Saturday, October 24, 2009

Let's play wild like wildcats do


Tall Cool One (2006 Remastered LP Version) - Robert Plant

NaNoWriMo starts in exactly one week and just under twelve hours as I write this post. Since I'm between projects at the moment, I've used the past couple of days to keep my writing muscles sharp by penning the first part of a Steampunk tale, which has been a recent reading interest of mine.

If you're unfamiliar with the genre of Steampunk, I would define it at its simplest as anachronistic technology introduced into a 19th-Century setting. Recent examples would include some of the gizmos in the excellent show Warehouse 13 (currently done with its first season) like the Tesla ray gun, the Farnsworth video communicator, and the Edison electric automobile. Steampunk is H. G. Wells and Jules Verne, Steamboy, Castle in the Sky. It's steam-powered mechanical men, airships like naval battleships, and ... rockets.

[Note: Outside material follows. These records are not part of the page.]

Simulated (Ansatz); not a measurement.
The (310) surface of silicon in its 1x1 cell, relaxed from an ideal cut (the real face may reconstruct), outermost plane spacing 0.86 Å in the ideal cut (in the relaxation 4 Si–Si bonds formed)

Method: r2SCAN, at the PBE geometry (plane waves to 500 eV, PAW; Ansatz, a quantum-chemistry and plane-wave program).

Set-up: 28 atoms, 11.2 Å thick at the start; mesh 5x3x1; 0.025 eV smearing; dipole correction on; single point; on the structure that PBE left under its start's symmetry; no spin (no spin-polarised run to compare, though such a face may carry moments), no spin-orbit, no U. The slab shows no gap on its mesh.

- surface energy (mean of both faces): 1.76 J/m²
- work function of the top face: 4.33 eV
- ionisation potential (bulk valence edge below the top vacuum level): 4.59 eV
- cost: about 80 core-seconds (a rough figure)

And of course, the stories are not simply about the technology, but about how the advanced tech has affected the lives of the characters within the stories, because we'd all rather read stories about people instead of things. Here's a taste of my own tale, with a working title of Ad Venus, Fidens (To Venus, Fearlessly):

Twas the day before Christmas, and a fine day for rocketry. The fellows and I had gathered in a snow-covered cow pasture to the east of Denver, with our needles of steel and iron, wood and bamboo, ready to challenge the rarefied heights of the wintry air.

Gwen and the boys sat in the wagon, wrapped up in wool blankets and scarves, sipping at hot cider from the Youngs’ stove. My wife’s cheeks were red from the bracing cold of the morning, but she smiled gamely at me as I set up my projectile, a Hale rocket with fourteen pounds of caked fuel between nose cone and the bell-shaped exhaust nozzle. The gantry was giving me fits; I’d dropped at least three bolts into the snow and was wet through the knees of my trousers from hunting for them.